Farm museum lets thousands visit yesteryear

History: Fun and a sampling of life in the 1800s are ladled out to 100,000 visitors a year.

April 25, 2004|By Ellie Baublitz | Ellie Baublitz,SUN STAFF

The most popular tourist attraction in the county, the Carroll County Farm Museum, lies in the heart of Carroll's gently rolling hills, a reminder of days gone by.

The 140-acre working farm and museum is the site of a dozen major events throughout the year that bring 100,000 people from around the region for fun and relaxation, as well as for a variety of educational programs.

The farm was created in July 1852 as the county's almshouse, or poorhouse, also called the county home. A farmhouse, dormitory-style building, springhouse, barns and other outbuildings were constructed in 1852 and 1853 as a place for the poor who had no money or place to stay.

A paid staff took care of the poor families who lived there, as well as indigent visitors who spent the night, and even mentally ill people and criminals who were put in rooms with bars on the windows.

Residents who were able worked around the farm, raising food and helping in other capacities.

During the Civil War, Confederate and Union troops stayed on the grounds.

On June 30, 1965, the county closed the facility as the county home and established the Carroll County Farm Museum. It officially opened in the summer of 1966 and the first event, a fall harvest festival on Oct. 22, 1966, attracted 5,800 people.

Today, the farm museum is managed and promoted by Dottie Freeman, her staff and a core of volunteers. Together, they care for more than 10,000 historical artifacts, create and operate educational programs, and hold events throughout the year.

Annual events include Traditional Arts Week in April; Civil War Living History Encampment, Blacksmith Days, and Spring Muster and Antique Fire Equipment Show in May; Fiddlers' Convention in June; Old-Fashioned July 4 Celebration and Fireworks Display, Common Ground on the Hill's American Music and Arts Festival and the children's Living History Camp in July. September brings Steam Show Days and the Maryland Wine Festival; October is for Fall Harvest Days; and in December, the museum sparkles with themed Christmas decorations during the Holiday Visit.

As a working 19th-century farm, the museum features period furnishings, tools and equipment.

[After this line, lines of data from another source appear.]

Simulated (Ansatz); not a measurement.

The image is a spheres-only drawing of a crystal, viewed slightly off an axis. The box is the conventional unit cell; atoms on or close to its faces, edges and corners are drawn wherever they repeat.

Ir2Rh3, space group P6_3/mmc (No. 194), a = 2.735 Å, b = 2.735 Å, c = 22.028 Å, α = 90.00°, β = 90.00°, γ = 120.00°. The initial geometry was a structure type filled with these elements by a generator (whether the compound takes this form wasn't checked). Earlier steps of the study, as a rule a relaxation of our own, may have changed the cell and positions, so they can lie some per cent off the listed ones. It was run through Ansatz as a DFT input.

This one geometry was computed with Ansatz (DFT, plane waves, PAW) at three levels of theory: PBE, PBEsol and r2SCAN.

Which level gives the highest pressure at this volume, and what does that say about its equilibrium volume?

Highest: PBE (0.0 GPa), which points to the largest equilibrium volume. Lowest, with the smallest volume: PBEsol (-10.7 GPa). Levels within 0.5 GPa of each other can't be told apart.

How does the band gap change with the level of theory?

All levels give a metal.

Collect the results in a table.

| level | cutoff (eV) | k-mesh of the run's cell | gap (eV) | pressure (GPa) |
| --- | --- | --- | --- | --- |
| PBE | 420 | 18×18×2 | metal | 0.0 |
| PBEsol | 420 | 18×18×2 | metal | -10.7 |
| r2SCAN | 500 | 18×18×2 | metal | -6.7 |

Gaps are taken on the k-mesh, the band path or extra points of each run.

The buildings have been renovated with new roofs and the bricks repointed and cleaned. A couple of years ago, the Mearing Barn was dismantled from its site on Uniontown Road and reassembled on the museum grounds to house a carriage exhibit, enlarged gift shop and meeting room.

A trapper's log cabin was turned into a one-room schoolhouse display, while the old broom shop is now a replica of a late 19th-century general store. The springhouse has been renovated and given an ornate iron gate and railing. The reception barn got new flooring and accessible bathrooms.

An heirloom garden was started after a historian was hired, and features vegetables and plants from the Colonial era.

A tea parlor in the farmhouse, as well as the flower garden, is the site for teas. Outside, there is a fishpond, croquet lawn, horseshoe pit and volleyball court. More space has been given over to the farm animals for grazing and showing them off to visitors.

Freeman started the Traditional Arts School, offering classes in 19th-century crafts in the fall and winter, in addition to Traditional Arts Week. Skilled artisans teach such crafts as blacksmithing, tinsmithing, weaving, basketmaking, open-hearth cooking, chair caning, folk art painting, soapmaking and woodcarving.

The farm museum also is a popular attraction for schoolchildren, who come by the busloads to find out about life 150 years ago.

"I wanted to promote education as well as the preservation of old buildings," Freeman said.

In addition, Freeman uses the early American bartering system to get things she needs for the museum by creating partnerships with other organizations and agencies that use the farm museum. Charitable groups, for instance, use the museum to hold fund-raising walks, in exchange for giving the museum free publicity in their materials.

Thanks largely to Freeman, her staff and the support the facility gets from the county, the farm museum has become a role model for other such museums. Freeman gets calls regularly from other locales wanting to create a farm museum and seeking her and her staff's expertise.

"This museum is more than just something old -- there are educational outlets and special events," Freeman said. "You offer the old -- you promote an era of time, in our case the late 1800s, but you also offer the new -- there are different avenues you can take to bring it to life again.

"As manager, it's my job and my goal to make this museum exciting and make it the showplace that Carroll County wants it to be," Freeman said.

The Carroll County Farm Museum is at 500 S. Center St., Westminster.

The museum is open in April for group tours by appointment; in May, June, September and October on weekends; in July and August, Tuesday through Sunday; and in December for the Holiday Visit.